Note: This bug is displayed in read-only format because the product is no longer active in Red Hat Bugzilla.

Bug 1609230

Summary: memory leak on 1.36 on randomly overwriting priority messages in ring prio queue
Product: Red Hat Enterprise MRG Reporter: Pavel Moravec <pmoravec>
Component: qpid-cppAssignee: Mike Cressman <mcressma>
Status: CLOSED ERRATA QA Contact: Zdenek Kraus <zkraus>
Severity: high Docs Contact:
Priority: high    
Version: 3.2CC: aconway, gsim, jross, mcressma, pmoravec, zkraus
Target Milestone: 3.2.11   
Target Release: ---   
Hardware: x86_64   
OS: Linux   
Whiteboard:
Fixed In Version: qpid-cpp-1.36.0-20 Doc Type: Bug Fix
Doc Text:
Cause: When a priority ring queue is filled to overflowing with messages of various priorities, and has no consumer, but only a browsing client, Consequence: an internal data structure accumulates as the messages are delivered to the client, causing a slow memory leak. Fix: The internal data is now released when the message is delivered to the browsing client Result: and the memory leak is no longer present.
Story Points: ---
Clone Of: Environment:
Last Closed: 2018-09-11 17:20:33 UTC Type: Bug
Regression: --- Mount Type: ---
Documentation: --- CRM:
Verified Versions: Category: ---
oVirt Team: --- RHEL 7.3 requirements from Atomic Host:
Cloudforms Team: --- Target Upstream Version:
Embargoed:
Attachments:
Description Flags
Massif diagram of qpidd memory during 1.6M message reproducer
none
Raw massif data for 1.6m message reproducer none

Description Pavel Moravec 2018-07-27 10:26:19 UTC
Description of problem:
When finding a reproducer for bz1609227, I discovered there is a small but steady memory accumulation in one scenario when one randomly sends priority messages to a priority ring queue with browser and no consumer.

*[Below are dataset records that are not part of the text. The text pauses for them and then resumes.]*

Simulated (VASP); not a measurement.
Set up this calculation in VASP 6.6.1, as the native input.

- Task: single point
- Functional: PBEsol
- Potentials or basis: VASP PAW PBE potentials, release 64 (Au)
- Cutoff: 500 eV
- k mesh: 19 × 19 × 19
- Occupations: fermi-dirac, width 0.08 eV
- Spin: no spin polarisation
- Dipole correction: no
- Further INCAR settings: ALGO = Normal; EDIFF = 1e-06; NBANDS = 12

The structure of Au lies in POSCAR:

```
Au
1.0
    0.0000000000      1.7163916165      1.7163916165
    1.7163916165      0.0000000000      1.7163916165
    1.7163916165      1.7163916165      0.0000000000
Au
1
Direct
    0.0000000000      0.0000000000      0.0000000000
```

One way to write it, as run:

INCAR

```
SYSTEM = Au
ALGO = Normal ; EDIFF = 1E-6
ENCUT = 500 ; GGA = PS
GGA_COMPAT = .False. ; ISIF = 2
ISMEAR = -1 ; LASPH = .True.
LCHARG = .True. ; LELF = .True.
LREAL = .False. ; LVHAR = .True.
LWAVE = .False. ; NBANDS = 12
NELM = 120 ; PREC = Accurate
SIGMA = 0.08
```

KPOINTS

This bug is not present in 0.18. It affects just primary broker, backup brokers have stable memory footprint.


Version-Release number of selected component (if applicable):
qpid-cpp-server-1.36.0-11.el7.x86_64


How reproducible:
100%


Steps to Reproduce:
- run this script:

killall qpid-send qpid-receive

queue=RingPrio
qpid-receive -a "${queue}; {create:always, node:{ type:queue, x-bindings:[{exchange: 'amq.direct', queue: '${queue}', key:'${queue}'}], x-declare:{'alternate-exchange':'amq.fanout', arguments:{'qpid.max_count':1000, 'qpid.max_size':1000000, 'qpid.policy_type':'ring', 'x-qpid-priorities':10}}}}" --print-content=no --capacity=1 --receive-rate=1

qpid-receive -a "${queue}; {mode:browse}" -f --print-content=no &

while true; do
	for i in $(seq 1 10); do
		qpid-send --priority=$i -m 100 -a "${queue}" &
	done
	while [ $(pgrep qpid-send | wc -l) -gt 0 ]; do
		sleep 0.1
	done
	sleep 0.01
done

- monitor memory footprint over time


Actual results:
memory grows by several MBs per minute


Expected results:
no memory growth


Additional info:

Comment 1 Alan Conway 2018-08-07 15:55:10 UTC
This seems consistent with the analysis of bug 1609227 - growth of a non-sparse MessgeDev because it allocates space for all message IDs between the oldest high-priority message and the latest message ID. 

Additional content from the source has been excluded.